Why bother with performance?
Overview
Teaching: 10 min
Exercises: 5 minQuestions
What is software performance?
Why is software performance important?
How can performance be measured?
What is meant by flops, walltime and CPU hours?
How can performance be enhanced?
How can I use compute resources effectively?
Objectives
Understand the link between software performance and hardware
Identify the different methods of enhancing performance
Calculate walltime, CPU hours
What is software performance?
The concept of performance is generic and can apply to many factors in our lives, such as our own physical and mental performance. With software performance the emphasis is not on using the most powerful machine, but on how best to utilise the power that you have.
Imagine you are the chef in a restaurant and you are able to prepare the perfect dish, every time You are also able to produce a set 7 course meal for a table of 3-6 without too much difficulty. If you are catering a conference dinner though, it becomes more difficult, as people would be waiting many hours for their food. However, if you could delegate tasks to a team of 6 additional chefs who could assist you (while also communicating with each other), you have a much higher chance of getting the food out on time and coping with a large workload. With 7 courses and a total of 7 chefs, it’s most likely that each chef will spend most of their time concentrating on doing one course.
When we dramatically increase the workload we need to distribute it efficiently over the resources we have available so that we can get the desired result in a reasonable amount of time. That is the essence of software performance, using the resources you have to the best of their capabilities.
Why is software performance important?
This is potentially a complex question but has a pretty simple answer when we restrict ourselves to the context of this lesson. Since the focus here is our usage of software that is developed by someone else, we can take a self-centred and simplistic approach: all we care about is reducing the time to solution to an acceptable level while minimising our resource usage.
This lesson is about taking a well-informed, systematic approach towards how to do this.
Enhancing performance: rationale
Imagine you had a
10x10x10
box like the one below, divided up into smaller boxes, each measuring1x1x1
. In one hour, one CPU core can simulate one hour of activity inside the smaller box. If you wanted to simulate what was happening inside the large box for 8 hours, how long will it take to run if we only use one CPU core?Solution
8000 hours…close to a year!
This is way longer than is feasibly convenient! But remember, that is utilising just one core. If you had a machine that could simulate each of those smaller boxes simultaneously and a code that enables each box to effectively interact with each other, the whole job would only take roughly an hour (but probably a little more because of issues we will discuss in subsequent episodes).

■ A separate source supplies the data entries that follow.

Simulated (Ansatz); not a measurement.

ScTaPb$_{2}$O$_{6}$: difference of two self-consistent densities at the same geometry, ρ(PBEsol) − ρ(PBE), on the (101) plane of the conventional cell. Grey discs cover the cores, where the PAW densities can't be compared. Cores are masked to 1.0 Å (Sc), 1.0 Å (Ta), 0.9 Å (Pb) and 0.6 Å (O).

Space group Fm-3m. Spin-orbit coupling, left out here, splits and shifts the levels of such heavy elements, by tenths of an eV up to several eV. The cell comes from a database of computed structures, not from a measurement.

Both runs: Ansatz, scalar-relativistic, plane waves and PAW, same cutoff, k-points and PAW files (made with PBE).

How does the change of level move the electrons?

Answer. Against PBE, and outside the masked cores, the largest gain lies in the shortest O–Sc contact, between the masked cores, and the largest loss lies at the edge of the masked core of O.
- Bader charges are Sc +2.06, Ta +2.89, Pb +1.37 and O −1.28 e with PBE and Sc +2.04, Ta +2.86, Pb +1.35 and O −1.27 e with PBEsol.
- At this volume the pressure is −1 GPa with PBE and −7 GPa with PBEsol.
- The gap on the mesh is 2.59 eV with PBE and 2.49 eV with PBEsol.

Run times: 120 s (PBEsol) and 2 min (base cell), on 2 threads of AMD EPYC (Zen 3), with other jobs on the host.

How is performance measured?
There are a number of key terms in computing when it comes to understanding performance and expected duration of tasks. The most important of these are walltime, flops and CPU hours.
Walltime
Walltime is the length of time, usually measured in seconds, that a program takes to run (i.e., to execute its assigned tasks). It is not directly related to the resources used, it’s the time it takes according to an independent clock on the wall.
Flops
Flops (or sometimes flop/s) stands for floating point operations per second and they are typically used to measure the (theoretical) performance of a computer’s processor.
The theoretical peak flops is given by
Number of cores * Average frequency * Operations per cycle
What a software program can achieve in terms of flops is usually a surprisingly small percentage of this value (e.g., 10% efficiency is not a bad number!).
Since in our case we don’t develop or compile the code, the only influence we have on the flops achieved by the application is by dictating the choices it makes during execution (sometimes called telling it what code path to walk).
CPU Hours
CPU hours is the amount of CPU time spent processing. For example, if I execute for a walltime of 1 hour on 10 CPUs, then I will have used up 10 CPU hours.
Maximising the flops of our application will help reduce the CPU hours, since we will squeeze more calculations out of the same CPU time. However, you can achieve much greater influence on the CPU hours by using a better algorithm to get to your result. The best algorithm choice is usually heavily dependent on your particular use case (and you are always limited by what algorithm options are available in the software).
Calculate CPU hours
Assume that you are utilising all the available cores in a node with 40 CPU cores. Calculate the CPU hours you would need if you expect to run for 5 hours using 2 nodes.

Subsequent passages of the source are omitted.